The West Hampstead Walking on Sunshine singer on turning 60, writing her own songs and winning Eurovision

Ham & High: Katrina Leskanavich with her backing group the Waves celebrates her victory after winning the Eurovision Song Contest at the Point Theatre in Dublin, Saturday May 3 1997. Pic John Giles.PAKatrina Leskanavich with her backing group the Waves celebrates her victory after winning the Eurovision Song Contest at the Point Theatre in Dublin, Saturday May 3 1997. Pic John Giles.PA (Image: PA Archive/PA Images)

One of the defining achievements of Katrina and the Waves’ career came when they were several glasses of champagne down in the Green Room at The Point in Dublin.

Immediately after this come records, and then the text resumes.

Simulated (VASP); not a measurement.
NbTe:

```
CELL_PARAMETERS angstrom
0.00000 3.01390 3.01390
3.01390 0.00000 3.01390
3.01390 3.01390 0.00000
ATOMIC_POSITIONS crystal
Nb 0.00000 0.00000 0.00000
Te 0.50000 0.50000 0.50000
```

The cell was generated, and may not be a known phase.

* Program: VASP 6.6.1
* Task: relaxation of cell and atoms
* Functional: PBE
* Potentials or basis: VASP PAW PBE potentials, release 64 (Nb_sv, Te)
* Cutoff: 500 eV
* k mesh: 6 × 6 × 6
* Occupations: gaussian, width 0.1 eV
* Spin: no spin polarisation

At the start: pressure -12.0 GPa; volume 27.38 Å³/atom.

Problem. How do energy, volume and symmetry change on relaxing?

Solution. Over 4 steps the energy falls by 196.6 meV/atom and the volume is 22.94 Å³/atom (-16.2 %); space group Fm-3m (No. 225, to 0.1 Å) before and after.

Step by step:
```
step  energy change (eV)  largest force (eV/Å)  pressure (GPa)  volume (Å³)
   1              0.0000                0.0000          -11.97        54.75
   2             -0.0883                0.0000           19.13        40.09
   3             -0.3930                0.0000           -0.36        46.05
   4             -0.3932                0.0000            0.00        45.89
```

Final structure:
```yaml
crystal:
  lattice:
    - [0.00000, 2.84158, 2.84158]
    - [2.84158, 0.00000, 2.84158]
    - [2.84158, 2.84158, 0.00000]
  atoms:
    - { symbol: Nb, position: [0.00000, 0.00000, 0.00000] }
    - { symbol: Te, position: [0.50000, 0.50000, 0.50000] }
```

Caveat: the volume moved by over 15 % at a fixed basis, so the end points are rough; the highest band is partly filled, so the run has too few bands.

It was 1997, the Irish were hosting the Eurovision Song Contest, but the UK entry was so sure they wouldn’t win, they were tucking into the complimentary bar.

“It was the most nerve wracking two minutes and 58 seconds of my life,” says lead singer Katrina.

“We were used to performing gigs to thousands but the pressure once you got out there was astonishing. I was thrown by how nervous I was. The thought of how many people were watching, relying on you, of letting down the country you are representing so they say ‘we should have got an English girl to sing it’. When I turned to see my backing singers so relaxed they said ‘betablockers darling’.

Ham & High: Katrina Leskanavich singing the winning entry for the Unitede Kingdom atthe Point Theatre in Dublin, Saturday May 3 1997, as Katrina and the waves won the Eurovision Song Contest. Pic John Giles.PAKatrina Leskanavich singing the winning entry for the Unitede Kingdom atthe Point Theatre in Dublin, Saturday May 3 1997, as Katrina and the waves won the Eurovision Song Contest. Pic John Giles.PA (Image: PA Archive/PA Images)

The West Hampstead musician adds: “People said ‘you will never win’ so even in the Green Room we thought we might as well sit back and enjoy it. We were about 300 sheets to the wind when we were told ‘you have to do it again because you won! I missed the words, you can see me laughing, coming in at the wrong time.”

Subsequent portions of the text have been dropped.